The Nets got some bad news Thursday.  Rashad Vaughn, the 18-year-old UNLV shooting guard, decided against working out for the Nets. "Mocked" at around No. 20, he would have been the highest ranked prospect to show his stuff to the Nets brass.

So did Richaun Holmes, the 6'10" power forward out of Bowling Green who's a mid second round prospect. With Michael Qualls, another 6'5" shooting guard out of Arkansas out with an ACL issue, the Nets were left with only three prospects, none likely to be drafted.

With a week to go before Barclays Center is filled with screaming fans --most of whom are likely to be Knick partisans, things are still unclear, but rumors are on the rise.  Here's a few things to ponder...
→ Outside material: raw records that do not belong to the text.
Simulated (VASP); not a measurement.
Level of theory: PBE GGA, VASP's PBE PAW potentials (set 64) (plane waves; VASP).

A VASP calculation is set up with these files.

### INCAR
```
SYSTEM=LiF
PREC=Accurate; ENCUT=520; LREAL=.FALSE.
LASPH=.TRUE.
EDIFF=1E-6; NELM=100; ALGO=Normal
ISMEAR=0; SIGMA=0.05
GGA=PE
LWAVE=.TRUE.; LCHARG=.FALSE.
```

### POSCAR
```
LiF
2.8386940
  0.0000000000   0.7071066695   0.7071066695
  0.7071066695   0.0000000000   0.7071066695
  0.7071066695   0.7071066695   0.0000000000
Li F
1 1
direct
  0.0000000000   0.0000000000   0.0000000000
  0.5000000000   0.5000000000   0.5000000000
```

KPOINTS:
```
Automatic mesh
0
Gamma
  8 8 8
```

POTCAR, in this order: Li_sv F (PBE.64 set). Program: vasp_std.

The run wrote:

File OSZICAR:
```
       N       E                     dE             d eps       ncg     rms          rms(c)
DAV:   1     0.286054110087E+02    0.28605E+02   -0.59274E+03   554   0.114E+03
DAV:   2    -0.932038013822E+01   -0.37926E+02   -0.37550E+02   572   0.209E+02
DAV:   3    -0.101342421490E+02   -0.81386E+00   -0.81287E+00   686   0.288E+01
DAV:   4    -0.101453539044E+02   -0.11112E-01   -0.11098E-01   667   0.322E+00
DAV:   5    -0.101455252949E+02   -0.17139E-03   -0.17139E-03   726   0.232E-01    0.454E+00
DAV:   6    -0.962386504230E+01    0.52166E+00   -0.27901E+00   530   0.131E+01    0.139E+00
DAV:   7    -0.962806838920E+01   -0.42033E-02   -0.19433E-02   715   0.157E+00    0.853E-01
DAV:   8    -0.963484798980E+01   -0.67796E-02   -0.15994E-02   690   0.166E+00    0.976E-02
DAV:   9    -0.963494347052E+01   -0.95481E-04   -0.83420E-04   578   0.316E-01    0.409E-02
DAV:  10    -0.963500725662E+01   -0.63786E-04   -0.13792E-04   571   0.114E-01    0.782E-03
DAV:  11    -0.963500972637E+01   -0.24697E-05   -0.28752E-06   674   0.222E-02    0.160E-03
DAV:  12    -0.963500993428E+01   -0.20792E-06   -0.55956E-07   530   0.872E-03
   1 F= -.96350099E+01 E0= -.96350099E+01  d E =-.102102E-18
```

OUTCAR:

--No player has been more associated with the Nets pick at No. 29 than Chris McCollough, the 20-year-old 6'10" forward out of Syracuse. More mock drafts have put his name next to "Brooklyn" than any other player, and that includes ESPN's Chad Ford and Jonathan Givony of Draft Express, the two most knowledgeable draftniks.  There are problems with McCollough, the biggest being his torn ACL.  In his latest mock draft, Ford notes that could work to the Nets advantage...if they want to take a risk.

McCullough tore his ACL and will likely miss most of the NBA season. But there is lottery talent there and given the Nets' atrocious draft pick situation in the coming years, they need to take a half-court heave here and hope, when healthy, McCullough can live up to his raw potential.

But would the Nets take a power forward who might not play much before mid-season?

--One Nets insider, asked a few weeks back about the team's priorities, responded "point guard, point guard, point guard," but as the draft process moves on, a lot of the Nets targets, particularly Cameron Payne of Murray State and Jerian Grant of Notre Dame, have moved up, in Payne's case way up. Delon Wright has been consistently ranked in the lower to mid 20's. None of those three have been in.

Only more significant point guard prospect is due to work out with the Nets, according to reports. That's Joseph Young of Oregon, who's rank is all over the place, with Ford putting him in the 20's and others dropping into the 50's.

--Billy King has said he hopes to move up, but he also noted he goes into every draft thinking that way.  Stefan Bondy has reported the Nets have offered Mason Plumlee around.  How high?  One would think Plumlee and the No. 29 pick could get them close to or into the lottery.

Who might they like up there (other than Payne, who's now listed at No. 14, or Grant, now listed at No. 19? In an interview Wednesday with ESPN Upstate, an ESPN affiliate in Spartanburg, NC., former assistant GM Bobby Marks said the Nets liked Devin Booker, the 6'6" Kentucky swingman, "a lot."  Booker, the youngest player in the Draft at 18, is now pegged at No. 9 in both the ESPN and Draft Express mocks.   Hard to imagine that the Nets could get that high using Plumlee and the No. 29 pick.

There's something else as well. This is a very top-heavy draft, with many saying that after No. 15, you're not likely to get anyone who can help immediately and forget about the second round!  While Tony Parker and Toni Kukoc were taken at No. 29, so was Marquis Teague.

--Other than Kristaps Porzingis, the 7'1" Latvian center/power forward, and Mario Hezonja, the 6'8" Croatian small forward, there are no likely international picks in the first round.  One league source says he can't recall a worse year for international prospects.  What that means is that the Euro-Stash market is thin as well.  Some of those seen as most likely Euro-Stash, players like  6'7" Timothe Luwawu and 6'11" Alpha Kaba, both Frenchmen, dropped out.

With this in mind, would it be smart for the Nets --or other teams-- to buy a second rounder to stash?  It costs nothing, beyond the price of the pick, in the short run, of course. But if there are limited chances a player taken that late will make the NBA. why bother?

Who else do we think they like? Other than the point guards and Booker? We don't know, but we've heard rumblings about R.J. Hunter, of Georgia State; J.P. Tokoto of North Carolina; and Anthony Brown of Stanford. Of course all this could all be academic. The Nets could make a deal or series of deals and move up.

As for all the speculation, all the mock drafts, one insider said simply that he found them "funny."